What was that z-variable all about? It disappeared when I refreshed the page. Damn, I really could have used those extra points... :) Did it have something to do with memory consistency?

Paul Tyma said...

martti: Damn, you caught me. My thought was that the assignment to value in the get is loop-invariant. That is, a compiler (or runtime) might realize that its silly to keep doing that calculation within the loop body when it doesn't look like it will change. And, as an optimization, move the statement out of the loop (breaking the whole point of the atomicInteger as a guard)

To counter that I added a spurious check in the while loop to see if value was then equal to some public static variable (which it theoretically never could be which is ok - but the compiler (hopefully) wouldnt know that). Note that some decompilers do something similar.

Anyway, I got the idea from Jeremy that because of the atomicInt usage, the compiler wouldn't do the loop-invariant code motion I feared. My empirical tests verified this.

Anonymous said...

I may be wrong or missing something, but if there is more than one field write as a consequence of calling map.put(), or if the field write is not atomic, then you are not guaranteed a consistent view of the map during the read operation - the map.get() - as the JLS doesn't guarantee atomic application or view of fields that are not read in the scope of the same lock, in other words, your reader threads could see the state of the map in an incorrect state.

While I would probably bet that map is probably not written to suffer from that problem, it seems you have a problem in theory, anyway.

I think this is probably what logan was referring to.

To reiterate - it seems that you have the proper barriers to prevent threads from accessing critical sections of code at the incorrect times, you haven't addressed the memory model and the possibility of a partial update having occurred.

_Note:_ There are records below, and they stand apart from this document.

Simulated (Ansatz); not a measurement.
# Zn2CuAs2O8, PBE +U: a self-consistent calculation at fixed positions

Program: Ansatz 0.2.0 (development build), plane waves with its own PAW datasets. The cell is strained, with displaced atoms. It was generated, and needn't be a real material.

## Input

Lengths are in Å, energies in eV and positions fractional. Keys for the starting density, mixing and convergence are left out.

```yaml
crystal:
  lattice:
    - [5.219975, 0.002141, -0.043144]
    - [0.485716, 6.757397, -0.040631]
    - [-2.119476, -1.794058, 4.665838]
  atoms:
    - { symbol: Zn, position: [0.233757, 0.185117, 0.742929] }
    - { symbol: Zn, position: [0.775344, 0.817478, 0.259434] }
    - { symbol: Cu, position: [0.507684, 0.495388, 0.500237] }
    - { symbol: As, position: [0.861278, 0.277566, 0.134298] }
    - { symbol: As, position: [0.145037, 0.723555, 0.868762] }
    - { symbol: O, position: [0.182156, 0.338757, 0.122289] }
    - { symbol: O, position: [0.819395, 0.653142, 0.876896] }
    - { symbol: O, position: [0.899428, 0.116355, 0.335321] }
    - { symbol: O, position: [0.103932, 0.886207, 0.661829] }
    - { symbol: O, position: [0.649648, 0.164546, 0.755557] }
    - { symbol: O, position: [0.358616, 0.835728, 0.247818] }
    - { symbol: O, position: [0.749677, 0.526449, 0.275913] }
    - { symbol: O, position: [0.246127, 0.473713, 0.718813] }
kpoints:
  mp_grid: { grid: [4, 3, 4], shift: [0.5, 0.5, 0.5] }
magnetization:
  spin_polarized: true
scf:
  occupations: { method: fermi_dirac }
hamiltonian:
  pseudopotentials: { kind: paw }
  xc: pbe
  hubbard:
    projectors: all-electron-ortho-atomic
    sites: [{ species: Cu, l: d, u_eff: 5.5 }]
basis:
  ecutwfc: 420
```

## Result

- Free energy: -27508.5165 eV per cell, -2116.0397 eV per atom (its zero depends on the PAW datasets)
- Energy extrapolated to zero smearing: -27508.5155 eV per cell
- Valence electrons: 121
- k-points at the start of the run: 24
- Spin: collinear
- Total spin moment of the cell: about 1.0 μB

Isn't this why ultimately the double-checked lock idiom failed?

Jeremy Manson said...

I am a big fan of lock-free algorithms. I'm not a big fan of people who don't know how to write lock-free algorithms trying to write them.

I am also not a big fan of using them when you don't have to use them. I have seen a few prematurely optimized attempts at lock-free algorithms that are... well, let's just say "sad".

And if you keep calling me Dr Memory Model, you are going to force me to call you Dr Optimizing Transforms.

Iceman said...

Correct me if I am wrong...

It seems you have thread barriers, but not memory barriers. You could end up reading partial flushes because you are not using any kind of construct that would ensure a coherent read of the map when doing map.get() (according to the JLS, synchronized doesn't just prevent more than one thread from entering critical sections, it also ensures that all mutations made under the same lock are visible by other threads acquiring that lock.)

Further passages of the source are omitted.